But an alternative description might read like this: A man on a self-appointed mission to expose an aging Nazi — one who has published an autobiography and has never been accused of war crimes — and hoping, in the process, to publish a book and land a movie deal.

Whatever the subtext, on Saturday Mr. Gould revealed his ruse to 97-year-old Bernhard Frank, once a trusted aide to Heinrich Himmler, the second most powerful man in Nazi Germany. Mr. Frank looked at his accuser and through the confusion of age and betrayal asked: “Are you my enemy or my friend?” according to a transcript of the encounter provided by Mr. Gould.

“I am your enemy,” Mr. Gould said, leaning in toward Mr. Frank. “I am your enemy.”

Mr. Gould announced on Tuesday that he and his cousin, Burton Bernstein, are filing a federal civil lawsuit against Mr. Frank in Washington that will assert that the ex-Nazi officer is responsible for orders issued on July 28, 1941, that spurred SS troops to kill their ancestors in an attack on the village of Korets, in Ukraine. Mr. Gould says he can provide documentary proof that Mr. Frank had a central role in the administration of the earliest days of the Holocaust as a desk officer who facilitated the machinery of Nazi death. This charge, however, has been dismissed by other experts on the Holocaust as overstated.

The suit will close out the unlikely journey of a self-styled historian with unorthodox techniques, and bring to an end his staged friendship with a former Nazi officer who confided in one taped interview that Himmler “was a good man” and that the Jews “dug their own grave” by oppressing the Germans.

“My enemy, Why?” Mr. Frank demanded according to the transcript.

“Because you killed my family,” Mr. Gould replied.

Mr. Frank has not been in hiding, and he is not regarded as a war criminal by the authorities in Germany who are responsible for policing the Nazi past.

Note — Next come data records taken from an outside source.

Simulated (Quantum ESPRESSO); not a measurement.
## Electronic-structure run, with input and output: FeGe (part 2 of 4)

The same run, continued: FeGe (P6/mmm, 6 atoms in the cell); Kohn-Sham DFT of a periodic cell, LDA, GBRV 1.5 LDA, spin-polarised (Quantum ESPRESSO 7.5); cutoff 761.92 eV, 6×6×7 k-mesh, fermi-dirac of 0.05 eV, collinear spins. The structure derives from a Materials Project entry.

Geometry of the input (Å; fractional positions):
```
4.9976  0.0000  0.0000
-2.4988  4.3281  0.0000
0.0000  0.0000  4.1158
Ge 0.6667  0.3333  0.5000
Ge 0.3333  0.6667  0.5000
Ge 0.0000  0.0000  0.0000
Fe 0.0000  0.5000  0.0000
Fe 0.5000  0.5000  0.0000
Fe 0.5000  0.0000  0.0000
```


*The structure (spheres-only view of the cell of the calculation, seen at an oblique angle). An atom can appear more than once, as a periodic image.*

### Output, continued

Indeed, four years ago Mr. Frank published a book here about his Nazi career, called “As Hitler’s Commandant — From the Wewelsburg to the Berghof,” complete with photographs of himself as a dashing young officer in uniform. He has also appeared on German television in shows about the Third Reich.

During the Nazi era, he served as a librarian at Wewelsburg Castle, the ideological training ground for the SS. He subsequently occupied a senior position in Himmler’s administrative staff, keeping what was called the war diary. He co-signed some of Himmler’s orders for what was called “correctness” and later served as a commander in the Eastern Front. He eventually was made commander of the Obersalzberg, the site of Hitler’s mountain retreat, the Berghof. Toward the end of the war, Mr. Frank was ordered to arrest and kill Hermann Göring, an order which he defied.

All that is in Mr. Frank’s book.

Kurt Schrimm, chief of the Federal Archives Central Office for the Investigation of Nazi Crimes in Germany said that Mr. Frank’s name appears in the archives but never in connection with war crimes. Other Nazi experts also said that Mr. Frank was not linked to war crimes.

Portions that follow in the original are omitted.